Remington’s Birth Sesquicentennial


A quartet of 4¢ Remington commemoratives and a trio of 7¢ air mail stamps on a 1961 air mail cover with special delivery that took a round-about route to its destination: Dallas—Indianapolis—Savannah.

As an “Artist of the West,” Frederic Sackrider Remington received posthumous notice when his work appeared on the U.S. Post Office Department’s “first multicolored portrayal of a piece of fine art on an American postage stamp” (Commemorative Stamp Ceremony Program).
The Oct. 4, 1961, 4¢ issue marked the centennial of the artist’s birth in Canton, N.Y., showing a portion of his 1905 painting, “The Smoke Signal,” masterfully rendered on the Giori Press.
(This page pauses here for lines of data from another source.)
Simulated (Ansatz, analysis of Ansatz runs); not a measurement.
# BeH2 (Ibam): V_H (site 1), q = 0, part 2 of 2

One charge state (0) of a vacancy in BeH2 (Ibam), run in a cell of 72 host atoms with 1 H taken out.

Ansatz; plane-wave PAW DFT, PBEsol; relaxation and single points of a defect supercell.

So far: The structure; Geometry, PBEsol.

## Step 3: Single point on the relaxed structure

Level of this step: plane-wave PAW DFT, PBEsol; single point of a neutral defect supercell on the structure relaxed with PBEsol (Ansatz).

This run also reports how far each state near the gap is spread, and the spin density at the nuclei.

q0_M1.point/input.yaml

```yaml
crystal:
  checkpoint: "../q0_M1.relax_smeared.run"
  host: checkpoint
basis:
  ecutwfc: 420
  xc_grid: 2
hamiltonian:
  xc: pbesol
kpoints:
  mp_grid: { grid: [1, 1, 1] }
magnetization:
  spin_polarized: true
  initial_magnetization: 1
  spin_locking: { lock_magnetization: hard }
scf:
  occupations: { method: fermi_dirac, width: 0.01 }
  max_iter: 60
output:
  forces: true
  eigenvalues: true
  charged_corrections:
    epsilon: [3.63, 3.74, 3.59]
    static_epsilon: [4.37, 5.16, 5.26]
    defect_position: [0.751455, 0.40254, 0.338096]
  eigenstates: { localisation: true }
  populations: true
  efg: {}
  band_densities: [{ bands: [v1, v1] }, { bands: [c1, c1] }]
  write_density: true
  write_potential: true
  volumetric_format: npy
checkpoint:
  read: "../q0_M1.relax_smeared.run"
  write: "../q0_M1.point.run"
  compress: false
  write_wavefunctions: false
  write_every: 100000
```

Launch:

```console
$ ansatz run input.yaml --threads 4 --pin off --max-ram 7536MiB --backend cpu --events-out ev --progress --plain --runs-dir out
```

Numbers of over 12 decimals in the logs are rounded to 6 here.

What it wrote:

Remington died in 1909 at the age of forty-eight. In a relatively short life, he produced an amazing number of works as an illustrator, painter, sculptor, and author.
Two of his illustrations appeared in the 1898 Trans-Mississippi series: “Troops Guarding Train” on the 8¢ stamp and “Western Mining Prospector” on the 50¢ stamp. Remington called his original version of that image “The Gold Bug.”
Remington himself appeared on the 10¢ issue in the 1940 Famous Americans series.
In 1981, Remington’s 1902 bronze sculpture entitled “Coming Through the Rye” appeared on an 18¢ commemorative.
In 1998, the U.S. Postal Service used the Trans-Mississippi issues of 1898 as the basis for bi-color renditions of those stamps in a souvenir sheet, putting two of Remington’s works onto stamps for the second time.
The final appearance on a U.S. stamp of Remington’s work came in 2001 with a detail from his 1889 painting, “A Dash for the Timber,” appearing in the American Illustrators sheet of twenty 34¢ commemoratives.
These eight issues provide a glimpse into the prolific work of a beloved American artist whose creations recorded life in the West and still shape its images in the mind’s eye.